I’ve been spending some time pondering my leadership style, what works for me and what I admire in others.
It has been great to have some time out to reflect on how my leadership has developed over time, and the consistent ways of working that have underpinned my success and others that I look upon with admiration.
Aligning staff to organisation values and vision
This has been a key in all my workplaces. I’ve worked with teams to understand our shared purpose, why we work in an organisation and how each of our functions adds to our ability to achieve our mission.
I’ve realised, particularly in not for profit workplaces, how important deliberately building this aligned sense of purpose is. Salaries on offer are often below market rates, and staff need to work on a variety of tasks outside of their comfort zone. Especially in the current labour market staff have choices, they don’t have to work for you, and they absolutely do not have to work with agility across a range of disparate tasks. A shared commitment to higher order outcomes is the glue that binds people to the work.
It is so important to acknowledge how each person’s work is important and how together we’re contributing to a greater future. By working with and valuing each person, you build their alignment, capacity and drive.
By building a common sense of purpose and understanding of each other’s roles, you create a sense of team so staff help each other, rather than existing in silos. You also build momentum for doing and achieving more, rather than fear of additional projects leading to overwork and stress. New ideas emerge, new alliances and relationships across teams and there’s a buzz, with staff having each other’s backs and innovations emerging.
Being true to yourself as an individual, and as an organisation
It has taken years to accept that my considered, passionate and reflective manner as a leader is key to how I lead and to accept this as a strength.
Similarly, I’ve learned that organisations need to be authentic and play to their strengths. By building on what an organisation does well, and where it has a unique value proposition, you grow respect for an organisation and its functions and attract support and funding in due course. This has been as true in my leadership of a member body as it has leading a think tank.
There’s a deal of fear, risk and trust that underpins this focus on building and sticking to an authentic vision – that if you do work well, put effort into relationships and outputs you will succeed. It takes bravery, time and effort, but creates a sustainable base.

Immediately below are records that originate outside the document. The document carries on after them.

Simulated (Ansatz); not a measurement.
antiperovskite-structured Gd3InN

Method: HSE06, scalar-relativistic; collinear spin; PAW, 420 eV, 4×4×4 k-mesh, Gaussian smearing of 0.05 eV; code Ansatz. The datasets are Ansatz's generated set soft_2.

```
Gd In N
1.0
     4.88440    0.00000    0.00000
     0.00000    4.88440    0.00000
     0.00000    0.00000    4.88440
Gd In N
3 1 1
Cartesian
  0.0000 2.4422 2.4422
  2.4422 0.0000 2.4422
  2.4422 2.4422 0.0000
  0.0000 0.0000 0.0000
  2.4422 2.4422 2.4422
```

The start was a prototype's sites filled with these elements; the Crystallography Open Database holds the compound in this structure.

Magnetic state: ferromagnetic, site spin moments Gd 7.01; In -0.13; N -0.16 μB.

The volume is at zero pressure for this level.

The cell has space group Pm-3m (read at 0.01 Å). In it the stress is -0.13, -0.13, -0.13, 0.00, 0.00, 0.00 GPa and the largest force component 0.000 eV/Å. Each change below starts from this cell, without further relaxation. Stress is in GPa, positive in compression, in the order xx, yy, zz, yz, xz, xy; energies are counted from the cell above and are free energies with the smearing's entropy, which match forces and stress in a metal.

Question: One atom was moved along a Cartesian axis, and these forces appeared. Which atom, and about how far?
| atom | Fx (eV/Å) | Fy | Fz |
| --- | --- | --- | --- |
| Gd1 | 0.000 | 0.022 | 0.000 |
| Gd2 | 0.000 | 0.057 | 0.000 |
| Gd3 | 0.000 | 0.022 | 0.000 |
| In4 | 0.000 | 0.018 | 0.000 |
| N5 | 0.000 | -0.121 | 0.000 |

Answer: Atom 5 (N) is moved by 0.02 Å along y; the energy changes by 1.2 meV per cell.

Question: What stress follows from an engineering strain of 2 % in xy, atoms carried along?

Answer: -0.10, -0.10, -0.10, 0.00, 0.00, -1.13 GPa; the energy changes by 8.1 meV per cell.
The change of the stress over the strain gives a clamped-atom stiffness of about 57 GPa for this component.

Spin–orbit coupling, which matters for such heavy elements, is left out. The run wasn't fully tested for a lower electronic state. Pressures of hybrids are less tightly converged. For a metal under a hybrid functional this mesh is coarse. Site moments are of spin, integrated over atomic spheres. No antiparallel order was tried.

The alternative, a scattergun approach to secure any funding, is reputationally risky and likely to set an organisation back even if the initial sugar hit is grand.
Good leadership has enduring impacts on organisational capacity
A good leader capacity builds those around them, so when they leave an organisation has a team, reputation, culture and capacity to weather the storm.
Alignment to a central organisational vision remains, and staff continue to pursue shared goals. By bringing people with you on the leadership journey you create the environment for ongoing organisational success.
Good leaders work over a variety of time horizons to ensure the sustainability of an organisation. Investments in relationships, submissions and ideas bear fruit months, at times years, after you depart as an ongoing legacy of your work to position the organisation for success.